FX Energy Reports Higher Year-End 2009 Reserves and Production

Saturday, February 20, 2010

FX Energy, Inc. has announced its proved oil and gas reserves at year-end 2009 rose to 50.4 billion cubic feet equivalent ("Bcfe"). This figure is 4.5 Bcfe, or 10%, above the year-end 2008 figure of 45.9 Bcfe. Over the last six years the Company has enjoyed a 30% compound annual growth rate in proved oil and gas reserve volumes.

296 Percent Reserve Replacement Builds Net Value
Total extensions, discoveries and revisions for 2009 were 6.8 Bcfe. This represents reserve replacement of 296% compared to the 2.3 Bcfe of total production for the year. Exploration success helped drive significantly higher net values for total oil and gas reserves. The pre-tax net present value (discounted at 10 percent) of the Company's proved reserves rose to $169 million. This is $32 million, or 23%, higher than the 2008 year-end figure of $137 million. This is also the sixth consecutive annual increase in the Company's oil and gas reserves value.

The increases were the result of new reserves from the Company's Kromolice-2 discovery and the Grabowka development project, both in Poland, and the positive impact from increased oil and gas prices. Prices for the Company's domestic oil reserves increased from $24.58 per barrel in 2008 to $47.67 in 2009. Polish gas prices increased from $5.29 per mcf in 2008 to $5.95 in 2009.

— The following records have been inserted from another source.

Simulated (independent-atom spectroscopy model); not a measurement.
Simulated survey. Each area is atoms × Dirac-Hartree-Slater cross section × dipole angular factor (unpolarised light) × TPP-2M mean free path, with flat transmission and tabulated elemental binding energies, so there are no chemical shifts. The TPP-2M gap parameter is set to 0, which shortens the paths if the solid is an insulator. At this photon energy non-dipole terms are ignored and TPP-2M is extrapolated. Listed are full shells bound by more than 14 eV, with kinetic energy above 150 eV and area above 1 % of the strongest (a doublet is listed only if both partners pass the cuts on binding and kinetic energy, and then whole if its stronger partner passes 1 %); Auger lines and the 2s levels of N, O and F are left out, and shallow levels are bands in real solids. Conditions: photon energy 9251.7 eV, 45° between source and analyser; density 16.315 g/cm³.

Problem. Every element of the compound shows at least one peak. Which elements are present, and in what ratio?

Andy Pierce, Vice President Operations, remarked:
"We are especially pleased with these reserve results. This year, many US producers have had challenges replacing and growing reserves with US natural gas prices being so unpredictable. In contrast, gas prices in Poland were relatively strong and stable, and our exploration efforts there have continued to bear fruit. Our efforts over the last several years resulted in new gas field discoveries at Sroda, Roszkow and Kromolice in our Polish Fences concession, which have substantially boosted our reserves and our cash flow base."

Plans for 2010
Mr. Pierce continued, "Consequently, we will continue to devote the bulk of our exploration resources to Poland. Our current plans for 2010 include three new exploratory wells in the Fences concession and a new re-entry project in the Zakowo field in Poland. Any of these four projects could materially boost our reserves. We also plan to bring on new production from four of our prior discoveries. Three of these could be completed as early as year-end, which would add significantly to 2011 production and cash flow."

Production
FX Energy has also reported production figures for the fourth quarter and full year 2009. Total oil and gas production for the fourth quarter of 2009 was 1.08 Bcfe (billion cubic feet equivalent), or 280 percent of the 0.39 Bcfe produced in the fourth quarter of 2008. Full year 2009 production was 2.26 Bcfe, or 136 percent of the 1.67 Bcfe total produced in 2008.

New Gas Production Drives Results
The production increase for the Company in the 2009 fourth quarter was primarily the result of the Roszkow well in Poland, which began producing in late September 2009. This well was drilled and completed in 2007. It encountered 34 meters (110 feet) of net pay in a Rotliegend sandstone reservoir. The Roszkow well has proved reserves of 51.5 Bcfe, of which FX Energy owns 49%.

Higher Production Rates Expected to Continue
“We believe the 2009 fourth quarter production increase represents a significant inflection point for us,” said David Pierce, president and CEO of FX Energy. “Production now is of a magnitude to make an important contribution to capital spending. Not only was the production increase dramatic, but these new higher levels should be relatively sustainable. Gas wells in the Fences area, like the Roszkow well, have historically sustained their initial production rates for several years. We think the Company’s current production rate of 11.5 MMcfed (million cubic feet equivalent per day) is a relatively sustainable rate. In addition, we anticipate putting three more wells in three other Polish gas fields on production near the end of this year, which should boost production even higher and for a longer period.”

“Moreover,” continued Pierce, “Roszkow and the production results we are reporting today represent a very strong endorsement of our focus on the Polish Permian Basin. Just as the North American Permian Basin has been very good to US producers, and the western European Permian has been good to North Sea producers, we believe that the eastern European Permian could hold multiple, long-term, high potential exploration targets for us. Our discoveries with the Roszkow well and our six other commercial discoveries to date in our Fences concession give us even more confidence in the eastern European Permian.”